Remove a 1965 Mustang Engine

When restoring a 1965 Ford Mustang, the engine should come out, even if you don't need to rebuild it. It is easier to complete body work on the engine compartment when the engine is out of the vehicle. You might also take the engine out to rebuild it or to clean the outside of the engine so that you can have the perfect show car. Some hot-rodders also remove the engine in favor of a larger engine, but the narrow engine compartment limits your options, unless you are prepared to do some body-altering work.

Procedures:
1. Mark the hood bolts and the hood (matchmark) so that you don't have to spend an hour trying to adjust the hood when you put it back on. Slide a drain pan under the radiator petcock. Loosen the petcock and allow the radiator to drain. Slide another drain pan under the oil pan. Remove the oil pan bolt, using the appropriate socket, and allow the crankcase to drain. Dispose of the fluids in an appropriate manner.
2. Loosen the hose clamps on the air duct, using the screwdriver, then remove the air ducts. Remove the air box, using the appropriate socket. Disconnect the battery, negative cable first, using the appropriate wrench. Follow the battery cables down to the starter and the ground, then remove the cables, using the appropriate socket.
3. Slide an empty drain pan under the transmission lines at the radiator, then disconnect the transmission lines at the radiator, if your Mustang is an automatic, using the appropriate line wrench. Remove the upper and lower radiator hoses, using a screwdriver to loosen the hose clamps.
4. Break the fan bolts loose using the appropriate socket but do not remove them. Loosen the adjusting bolts for the air compressor (if equipped), the alternator and the power steering pump (if equipped). Push each accessory toward the engine to loosen tension on the belt. Lift the belts off the engine.
5. Unplug the wiring harness connectors for the air compressor and the alternator. On the alternator, use a wrench to remove the nut holding the power wire onto the alternator. Remove the power wire. Leave the hoses for the air compressor and the power steering pump attached to each accessory and move the accessories out of the way.
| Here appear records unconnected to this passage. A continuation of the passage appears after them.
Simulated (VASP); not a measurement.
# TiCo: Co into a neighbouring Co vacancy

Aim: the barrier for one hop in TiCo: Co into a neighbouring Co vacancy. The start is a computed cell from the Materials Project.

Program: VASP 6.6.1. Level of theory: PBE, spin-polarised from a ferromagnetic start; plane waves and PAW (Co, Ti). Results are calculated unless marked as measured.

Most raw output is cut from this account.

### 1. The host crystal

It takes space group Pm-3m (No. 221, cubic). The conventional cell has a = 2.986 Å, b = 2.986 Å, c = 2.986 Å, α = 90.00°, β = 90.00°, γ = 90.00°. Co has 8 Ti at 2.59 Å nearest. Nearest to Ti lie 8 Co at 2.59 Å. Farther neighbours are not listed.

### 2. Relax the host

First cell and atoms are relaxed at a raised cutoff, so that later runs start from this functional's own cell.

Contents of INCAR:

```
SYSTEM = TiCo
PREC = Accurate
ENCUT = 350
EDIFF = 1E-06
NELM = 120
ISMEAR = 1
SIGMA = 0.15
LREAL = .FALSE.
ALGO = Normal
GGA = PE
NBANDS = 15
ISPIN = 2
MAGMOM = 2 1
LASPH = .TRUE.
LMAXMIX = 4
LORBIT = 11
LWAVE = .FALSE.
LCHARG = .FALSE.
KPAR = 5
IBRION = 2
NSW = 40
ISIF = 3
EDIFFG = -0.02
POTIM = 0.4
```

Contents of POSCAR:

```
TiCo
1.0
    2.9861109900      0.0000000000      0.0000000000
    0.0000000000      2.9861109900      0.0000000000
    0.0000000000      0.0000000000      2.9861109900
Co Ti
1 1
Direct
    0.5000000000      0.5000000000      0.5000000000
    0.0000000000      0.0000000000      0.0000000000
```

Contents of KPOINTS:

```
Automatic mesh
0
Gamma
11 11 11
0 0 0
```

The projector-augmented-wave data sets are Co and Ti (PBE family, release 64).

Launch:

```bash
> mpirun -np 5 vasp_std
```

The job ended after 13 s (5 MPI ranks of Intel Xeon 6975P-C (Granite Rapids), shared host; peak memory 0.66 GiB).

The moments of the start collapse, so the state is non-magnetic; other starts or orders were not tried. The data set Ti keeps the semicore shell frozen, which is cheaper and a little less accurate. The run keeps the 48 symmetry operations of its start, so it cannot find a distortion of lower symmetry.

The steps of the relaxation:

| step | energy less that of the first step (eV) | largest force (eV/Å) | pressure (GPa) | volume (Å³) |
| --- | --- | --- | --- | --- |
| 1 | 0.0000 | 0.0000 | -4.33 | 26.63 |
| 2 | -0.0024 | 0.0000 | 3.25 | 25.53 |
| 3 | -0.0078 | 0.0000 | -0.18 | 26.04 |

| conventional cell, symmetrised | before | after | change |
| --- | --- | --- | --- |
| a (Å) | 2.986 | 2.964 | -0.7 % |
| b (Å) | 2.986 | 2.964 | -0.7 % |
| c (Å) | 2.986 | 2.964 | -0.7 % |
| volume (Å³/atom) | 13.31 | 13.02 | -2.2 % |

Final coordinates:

6. Unbolt the air conditioning condenser from the body but do not remove the lines. Tip the condenser forward, if the vehicle is equipped with air conditioning. If the engine is a 428 CJ, 429 Super CJ, Boss 302 or Boss 429, disconnect the inlet and outlet lines from the engine oil cooler, using the appropriate line wrench. Remove the hold-down bracket, then lift the oil cooler out of the engine compartment.
7. Remove the fan bolts, fan and upper pulley, using the appropriate socket. Disconnect the heater hoses at the water pump and the carburetor spacer, using a screwdriver. Remove the wiring from the starter, using the appropriate wrench. Unbolt and remove the starter, using the appropriate socket. Remove the accelerator rod at the carburetor, using a screwdriver. If you have a six-cylinder engine, remove the choke control cable at the carburetor, using a screwdriver.
8. Disconnect the fuel line at the fuel pump on the side of the block, using a screwdriver, then block the line by sticking a bolt in it. Remove the wires from the coil, using a small wrench. Pull the coil wire off the coil tower. Unplug the oil pressure and temperature sending units.
9. Remove the clutch retracting spring, clutch equalizer shaft and arm bracket at the underbody rail, if your Mustang is a manual shift. Remove the arm bracket and the equalizer shaft, using the appropriate socket.
10. Raise the car, using a floor jack. Support it with jack stands. Remove the flywheel housing upper retaining bolts, using the appropriate socket. The bolts are removed through the access holes in the floor pan. Disconnect the exhaust pipe at the exhaust manifold, using the appropriate socket. Disconnect the right and left engine mounts at the underbody brackets. Remove the flywheel housing cover. If the Mustang is a manual shift, remove the flywheel housing lower retaining bolts.
11. Disconnect the throttle valve vacuum line at the intake manifold, if the car is an automatic. Remove the converter housing lower retaining bolts, using the appropriate socket. Lower the car off the jack stands, using the floor jack. Slide the floor jack under the transmission and jack it up high enough to touch the transmission.
12. Attach the engine hoist to the engine by sliding bolts through the hoist chains and screwing the bolts into the bolt holes in the head. Double check that all wires and hoses are disconnected. Remove all engine mounts, using the appropriate socket. Lift the engine a few inches. Check again to ensure that all wires and hoses have been disconnected. Lift the engine out of the engine compartment and put it on an engine stand.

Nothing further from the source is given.